And the judge of the recent Elizabeth Curry Award from SLAB at the University of Slippery Rock, in writing the analysis of the winning poem (which was mine), referred to the poet throughout as "he."  (The contest entries were anonymous.)  I think this was because the poem reflected a realistic look at Montana farm life, and it also used the word "bullshit."

But okay, two of my collections (Midlife Muse and Crossing the Center Line) have dealt with a most feminine issue--that of menopause.  The poems in them have struck a cord with many women because I openly address experiences that they are either too embarrassed to talk about or sometimes even to think about.  And I have quite a few poems about sexuality, one collection in particular about illicit love affairs (Coloring Outside the Lines).  Another in progress is a collection on electronic love.  These are all written from a woman's viewpoint, either my own or others', mostly women's. 

I feel more qualified to write from a woman's stance for the obvious reason.  When I do so, as I do with every poem, I try to strip the layers away of whatever subject I'm addressing until I'm down to the core of it.  This requires an unflinching look and a willingness to write what I find there, no matter what is revealed.  These are truths as I either experience them or observe them.  That's what poetry should do I believe--deliver the truth.  And I do think that the truth is perhaps harder to communicate sometimes for women, especially of my generation.  We were brought up not to say the word fuck, for instance, when men said it all the time.  But there are scenarios that can only be described by using the word. I have a poem, in fact, about how my daughters taught me that it was okay to use it.  It's a very effective word, as long as it's used sparingly.



Pablo:  How do you define truth in poetry?  How factual are your truths?


Ellaraine:  Poetry by definition is creative writing.  Many poets and readers forget that and put poetry in a memoir or diary category.  In the workshop that I teach, "From Picture Books to Poetry," I've started having students write "lies" just to get them feeling comfortable with the creative aspect of poetry, because sometimes we have to write non-factually, either to get at core truths or to make our poems the best they can be.  The term "poetic license" didn't become cliché for nothing.

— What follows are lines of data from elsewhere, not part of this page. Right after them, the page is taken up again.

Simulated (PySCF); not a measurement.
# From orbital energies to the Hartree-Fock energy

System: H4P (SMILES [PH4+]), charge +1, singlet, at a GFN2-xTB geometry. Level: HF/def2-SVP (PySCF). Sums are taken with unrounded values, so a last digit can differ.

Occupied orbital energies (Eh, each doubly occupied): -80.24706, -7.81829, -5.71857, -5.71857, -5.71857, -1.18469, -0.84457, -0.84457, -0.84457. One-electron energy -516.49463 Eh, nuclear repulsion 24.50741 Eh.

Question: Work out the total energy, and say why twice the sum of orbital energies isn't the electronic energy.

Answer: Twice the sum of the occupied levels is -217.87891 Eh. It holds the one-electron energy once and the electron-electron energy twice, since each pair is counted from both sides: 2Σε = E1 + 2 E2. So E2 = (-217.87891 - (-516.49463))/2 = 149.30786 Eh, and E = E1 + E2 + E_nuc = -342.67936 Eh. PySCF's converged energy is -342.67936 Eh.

For me, the excellence of the poem is the only criteria for honesty. Of course I'm not advocating telling lies about particular people in poems.  In fact, that's one of the great things about creative writing--being able to change say, from first person to third person at will, thus protecting everyone's privacy--including my own.  I often write someone else's experience in first person and my own in third person.  Also, many of my poems are composite poems--ones that utilize multiple people and/or experiences but then tie them all together in one voice.  And I never tell which poems, or which parts of a poem, are factual.  It's a question I get often at readings, and I have to clamp my mouth shut in order to avoid giving a lecture.

Sometimes, too, poems inherently demand deviations from facts in order to read musically or to follow a particular form.  And what difference does it make if a dress is red instead of blue or if the experiences in the poem really happened to five people instead of one?  The only thing that matters is that the poem reads true, and the readers will know when it does. 



Pablo:  Do you have any expressible thoughts regarding writers (and poets in particular) using opposite gender pen names or about the use of pen names in general?


EllaraineOh, for sure I do.  First of all, pen names no matter what gender, are great fun, and they have a way of becoming alter egos. For instance, I often use mine in public. Everyone at the local Starbucks where I write every morning knows me as the first name of one of my pen names.  (It's so much easier to remember than Ellaraine.)  And let's face it, there are times in life that maybe we don't want to use our real name.

Writing-wise, having pen names has allowed me to get poems published that wouldn't be copasetic with the image of a children's picture book writer, a market that I wish to enter.  Publishers aren't likely to want a picture book writer, at least until she/he is established in the picture book market, to be known for sometimes writing sexually explicit poetry.  This type of conflict of interest is all the more relevant because of the Internet.

I've also found the made-up names to be handy in protecting others' privacy. For instance, I just wrote a poem about an experience my daughter had touring Europe as a member of a fairly famous rock band. To use my name, the last of which is also her name, would identify her and this band. She would be furious, and I wouldn't blame her.

Then sometimes we poets just want to pursue several different styles of writing, and for me it works to have different personas holding the pen. Oh yes, and it intrigues a fair percentage of editors/publishers. One of my pens has an ongoing correspondence with one of my editor's pen names. It's belly-laughing hilarious.

I have three pen names.  The first one originated back when I was first writing children's picture book manuscripts.  I'd sent seven, one at a time as they were rejected, to a certain publisher when she wrote back and told me not to submit any more.  I was green then as a writer, and this upset me terribly because I felt that all of my children's stories were vastly different from one another, and I had several more to send.  So I made up a name, used a friend's address and sent the rest.  She didn't take one, but at least I had the satisfaction of knowing they were read.

Now I tell all perspective editors in my submission letters when I'm using a pen name.  That's the right thing to do, and the right thing for them to do is to protect my privacy, which they've always honored.

And did I mention the romance or mystique of having a made-up name or two?